| The fine print
New Delhi, March 25: A long and messy US-led military campaign against Iraq will choke off overseas investments into the Indian markets and drive down the bourses, analysts and dealers said today.
At the start of the military campaign, foreign institutional investors were shovelling cash into the Indian bourses to scoop up shares in India’s swooning markets even as stocks rose on the New York Stock Exchange.
Analysts, however, expect the overseas investors to push the sell button if the war drags on, which will spook the world markets and make investors cautious about placing bets on the emerging markets.
“The foreign institutional investors (FIIs) will play cautiously as the war drags on,” said T. P. Raman, managing director of Sundaram Newton, a fund management firm. He reckoned the FIIs would go easy on equity purchases if the US troops got bogged down in the Iraqi desert.

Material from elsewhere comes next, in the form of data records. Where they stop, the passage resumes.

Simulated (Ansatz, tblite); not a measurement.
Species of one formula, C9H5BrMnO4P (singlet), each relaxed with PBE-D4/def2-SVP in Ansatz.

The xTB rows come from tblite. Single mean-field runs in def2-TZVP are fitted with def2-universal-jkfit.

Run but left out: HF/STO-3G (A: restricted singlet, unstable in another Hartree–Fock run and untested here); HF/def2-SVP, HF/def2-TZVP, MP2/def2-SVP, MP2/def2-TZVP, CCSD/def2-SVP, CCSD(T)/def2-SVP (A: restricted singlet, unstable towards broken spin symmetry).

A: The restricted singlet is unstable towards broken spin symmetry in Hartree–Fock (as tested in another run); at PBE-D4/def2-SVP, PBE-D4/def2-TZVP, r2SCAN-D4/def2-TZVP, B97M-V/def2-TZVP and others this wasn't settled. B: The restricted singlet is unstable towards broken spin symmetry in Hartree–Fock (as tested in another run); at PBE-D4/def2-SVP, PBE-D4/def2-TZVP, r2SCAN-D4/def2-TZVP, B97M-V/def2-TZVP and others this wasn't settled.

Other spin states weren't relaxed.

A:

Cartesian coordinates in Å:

Foreign funds, which provide the ballast to India’s liquidity-starved capital market, had purchased equities of around Rs 250 crore last week after sales of Rs 185 crore, according to data released by Securities and Exchange Board of India (Sebi).
Analysts also said the sensex — barometer of the Bombay Stock Exchange — largely mirrors the pitch and the roll of the global stock indices. A lengthy war would spur global oil prices and hurt a firm’s technology spending, especially in the United States which accounts for about 60 per cent of revenues for the domestic software firms.
“The Indian economy is most vulnerable to oil prices,” said Dhirendra Kumar, chief of fund tracker firm Value Research. “Although, the country is better off economically compared with the Gulf war in 1991, we are not as insulated from the global market conditions any longer.”
Dealers said a lingering war would not push up interest rates despite falling bond rates. “Interest rates would hold steady as the market is flush with excess liquidity and coupled with the fact that inflation is already on the rise,” said a dealer with a foreign bank.